What if the CIA hasn’t been a bad idea all along? That’s the theory underpinning The Quiet Americans, a look at the early days of the agency and its roots in World War II. Fascinating and detailed as the book is, I’m not sure I completely buy Scott Anderson’s thesis that if the guys on the ground would have been allowed to do it their way things might have worked out better.
Telling even part of the history of the CIA is a sprawling affair, which Anderson does by focusing on four early agency operatives, all of whom came out of the hastily assembled intelligence groups the United States used during the war. This Washington Post review summarizes them well:
Frank Wisner, the first chief of the CIA’s covert-operations unit, provides a top-down view of the early Cold War, while Michael Burke, a jack-of-all-trades charmer, delivers an agent’s experience from the ground up. The German émigré Peter Sichel, the most intriguing and least known of Anderson’s characters, spends most of his time in Berlin and Eastern Europe, while Edward Lansdale, the best known of the four, traipses through the Philippines. Lansdale gives the book its title, borrowed from Graham Greene’s novel “The Quiet American,” rumored to be based on Lansdale’s misadventures in Southeast Asia. An early adopter in the emerging field of “psychological warfare,” Lansdale would become best known for his clandestine scheming in Vietnam, but Anderson captures him at an earlier moment, as a young man grappling with the moral and logistical complexities of foreign intervention — more “Lawrence of Asia,” as his nickname suggested, than Dr. Strangelove.
What the CIA eventually becomes – a black hole out of which clandestine operations toppled governments and propped up dictators – has an origin story in Anderson’s telling. In the immediate aftermath of World War II, the Soviets treated the areas of Eastern Europe they liberated less as newly freed lands than as conquered territories. They installed puppet regimes, stripped resources, and even hauled people away to work in the Soviet Union in scenes reminiscent of the transport of Jews to concentration camps during the Holocaust. This was evil, without a doubt, but it was also a kind of fait accompli and there wasn’t anything short of another war that the US and its allies could do about it.
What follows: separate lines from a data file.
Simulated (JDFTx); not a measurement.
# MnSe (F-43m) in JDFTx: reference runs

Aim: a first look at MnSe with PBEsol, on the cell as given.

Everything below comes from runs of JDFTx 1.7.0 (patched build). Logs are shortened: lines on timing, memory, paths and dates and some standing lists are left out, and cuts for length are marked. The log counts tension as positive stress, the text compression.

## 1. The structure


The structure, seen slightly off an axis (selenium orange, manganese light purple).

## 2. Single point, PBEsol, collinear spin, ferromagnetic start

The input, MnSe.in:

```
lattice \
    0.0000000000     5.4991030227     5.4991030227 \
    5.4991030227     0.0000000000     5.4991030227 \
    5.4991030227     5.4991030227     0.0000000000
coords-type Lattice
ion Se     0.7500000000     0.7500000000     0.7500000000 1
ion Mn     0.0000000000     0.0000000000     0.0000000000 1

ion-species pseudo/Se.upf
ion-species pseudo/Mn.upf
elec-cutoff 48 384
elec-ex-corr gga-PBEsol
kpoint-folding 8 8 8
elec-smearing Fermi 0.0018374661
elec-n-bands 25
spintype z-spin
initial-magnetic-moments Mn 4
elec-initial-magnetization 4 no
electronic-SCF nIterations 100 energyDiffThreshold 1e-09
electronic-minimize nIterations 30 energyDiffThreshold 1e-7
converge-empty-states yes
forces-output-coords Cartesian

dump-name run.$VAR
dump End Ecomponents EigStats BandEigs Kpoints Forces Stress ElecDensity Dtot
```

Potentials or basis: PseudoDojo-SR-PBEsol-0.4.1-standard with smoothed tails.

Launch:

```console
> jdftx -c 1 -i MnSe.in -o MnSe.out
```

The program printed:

With Eastern Europe locked up, US foreign policy eyes turned toward what was now being called the Third World. The problem was that the thing that gave the Soviets such leverage in Europe – geographical proximity and boots on the ground – didn’t apply in Asia, Africa, or Central and South America. More to the point, populations in these areas often had legitimate grievances arising from generations of colonial rule. Instead of recognizing and working with that anger, the US saw everyone who didn’t toe their line as communists and battled against them accordingly.
A large part of Anderson’s story is about how the four titular quiet Americans came to become disillusioned with the CIA’s work. Part of that came from the abandonment of two American ideals in the name of fighting communists. The first was rejecting the anti-colonial position of the Roosevelt administration in favor of helping Cold War allies prop up their failing empires. This was always a bit hypocritical – we’ve got our empire, too – but siding with, say, the French in Southeast Asia over local independence movements only proved to the locals that if they wanted outside support it wasn’t coming from the Americans. Most spectacularly, this led to the morass that was the Vietnam War.
The other guiding principle that the US let slide in the name of fighting communism was a commitment to democracy. Two of the early CIA’s successes were orchestrating coups in Iran and Guatemala that deposed popularly elected leaders that were perceived as problematic. In Iran it was more down to British oil interests than anything else, while in Guatemala the CIA managed to turn an elected president who was, at most, a little left leaning into a communist scourge who had to be stopped at all costs (though Moscow didn’t even know who he was).
If ditching those principles were strike one and two, then the third was the Hungarian Revolution of 1956. For most of the Cold War up to that point CIA operatives had staged operations behind the Iron Curtain, flying in expat agents (many of whom were captured or killed – or both) and generally trying to lay the groundwork to aid in a popular uprising, should it come. When it did, in Hungary, the US didn’t do anything. Part of this was due to the specter of a nuclear war which everyone figured would arise from conflict in Europe. That led to the CIA guys, as one of them put it, not knowing what to do if they “won.”
Of course, there was no “winning” the games they were playing. I followed up this book with The Jakarta Method by Vincent Bevins, which focuses on the CIA’s role in overthrowing the Indonesian government in 1965. What’s interesting is that, in laying the background, Bevins provides some more detail on things like the Iranian and Guatemalan coups, making their unsavorinous clear, while pointing out the long-term consequences for those countries. In other words, even the successes of the early CIA really weren’t, in the long run.
This comes out sounding a little harsh on The Quiet Americans, which isn’t really fair. It’s a very compelling book, with lots of interesting details about not just some of the overseas operations, but also the political context back in the US. Indeed, one running thread was how J. Edgar Hoover pretty much had it in for the CIA from the beginning, since he wanted to run the intelligence show from the FBI. But there’s a definite theme that the CIA itself wasn’t a failure, but that it was failed by higher ups, in much the same way that, for years, the debacle in Vietnam was framed as what happens when the politicians don’t just get out of the way and let the military run the show.
But, overall, this is a very worthy read. Just remember to take it with just a few grains of salt.